Sports

The Stats That Will Define the N.F.L.’s Wild Card Weekend

In the N.F.L. playoffs, teams are as evenly matched as they will have been all season.

With opponents looking for whatever scant advantage exists, there are several statistical trends worth monitoring. Dropped passes, penalty yards, field-position differentials and fourth-quarter surges can all have a major impact on the results of this weekend’s elimination games.

Brady’s patented comebacks are still big. It’s the rest of his game that has grown smaller.

His Buccaneers (8-9) overcame fourth-quarter deficits in four of their victories. Tampa Bay beat back a 13-6 fourth-quarter deficit to beat the Los Angeles Rams, 16-13, in Week 9. Brady overcame a 16-3 deficit to beat the New Orleans Saints, 17-16, in Week 13. Brady also led the Buccaneers back from trailing by 16-6 to beat the Arizona Cardinals, 19-16, in overtime in Week 16, and then the next week they trailed by 21-10 before defeating the Carolina Panthers, 30-24, to clinch the N.F.C. South.

In those comebacks, the Buccaneers trailed by a combined 66-22 score in the fourth quarter, against opponents who ended the season with losing records. That does not exactly inspire confidence.

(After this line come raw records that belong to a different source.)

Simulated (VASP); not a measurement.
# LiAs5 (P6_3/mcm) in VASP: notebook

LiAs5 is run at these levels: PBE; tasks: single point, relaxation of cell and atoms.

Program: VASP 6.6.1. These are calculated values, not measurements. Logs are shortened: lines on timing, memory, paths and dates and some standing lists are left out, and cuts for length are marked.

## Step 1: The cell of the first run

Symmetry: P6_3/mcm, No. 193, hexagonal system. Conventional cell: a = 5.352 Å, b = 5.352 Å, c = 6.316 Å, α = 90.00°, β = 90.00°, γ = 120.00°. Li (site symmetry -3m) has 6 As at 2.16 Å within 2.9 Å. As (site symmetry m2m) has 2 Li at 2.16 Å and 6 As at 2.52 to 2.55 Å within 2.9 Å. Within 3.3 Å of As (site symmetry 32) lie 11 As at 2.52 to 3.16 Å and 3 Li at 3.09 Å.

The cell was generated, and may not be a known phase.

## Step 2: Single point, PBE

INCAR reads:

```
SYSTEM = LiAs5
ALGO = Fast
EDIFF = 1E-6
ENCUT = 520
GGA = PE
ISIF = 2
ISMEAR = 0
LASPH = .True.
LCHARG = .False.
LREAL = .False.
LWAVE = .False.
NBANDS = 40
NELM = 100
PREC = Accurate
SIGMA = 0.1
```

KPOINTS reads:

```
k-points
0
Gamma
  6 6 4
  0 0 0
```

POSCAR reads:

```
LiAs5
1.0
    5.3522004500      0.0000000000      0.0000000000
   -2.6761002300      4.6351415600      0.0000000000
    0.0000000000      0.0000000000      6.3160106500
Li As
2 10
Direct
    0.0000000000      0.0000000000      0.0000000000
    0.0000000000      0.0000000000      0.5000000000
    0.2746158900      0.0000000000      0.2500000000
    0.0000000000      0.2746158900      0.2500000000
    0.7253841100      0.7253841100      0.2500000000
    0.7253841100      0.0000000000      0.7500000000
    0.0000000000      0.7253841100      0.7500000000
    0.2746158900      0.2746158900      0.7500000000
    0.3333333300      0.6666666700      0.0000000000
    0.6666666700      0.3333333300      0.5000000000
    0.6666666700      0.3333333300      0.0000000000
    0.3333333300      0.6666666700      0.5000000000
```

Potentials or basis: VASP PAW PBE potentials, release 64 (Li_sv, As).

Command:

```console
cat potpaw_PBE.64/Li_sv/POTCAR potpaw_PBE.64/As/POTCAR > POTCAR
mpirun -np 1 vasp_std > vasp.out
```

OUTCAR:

Across the first, second and third quarters of regular-season games, Brady threw just 12 touchdowns, fewer than the Bears’ Justin Fields and the Texans’ Davis Mills (13 each), beleaguered young quarterbacks whose teams combined for a 6-27-1 record and earned the right to the top two picks in the 2023 draft. Brady then threw 13 fourth-quarter touchdowns, seven of them while trailing in the final four minutes, sometimes (though not always) during heroic comebacks.

Brady’s sorcery will probably not be enough to advance the Buccaneers through the playoffs, but his knack for fourth-quarter touchdowns is reason for opponents not to give the ball back if they can avoid it.

Cowboys quarterback Dak Prescott tied for the league lead with 15 interceptions and had the worst interception rate (3.8 percent) of any starter during the regular season. In each of his last seven games, he has thrown at least one interception and three of them have been returned for touchdowns.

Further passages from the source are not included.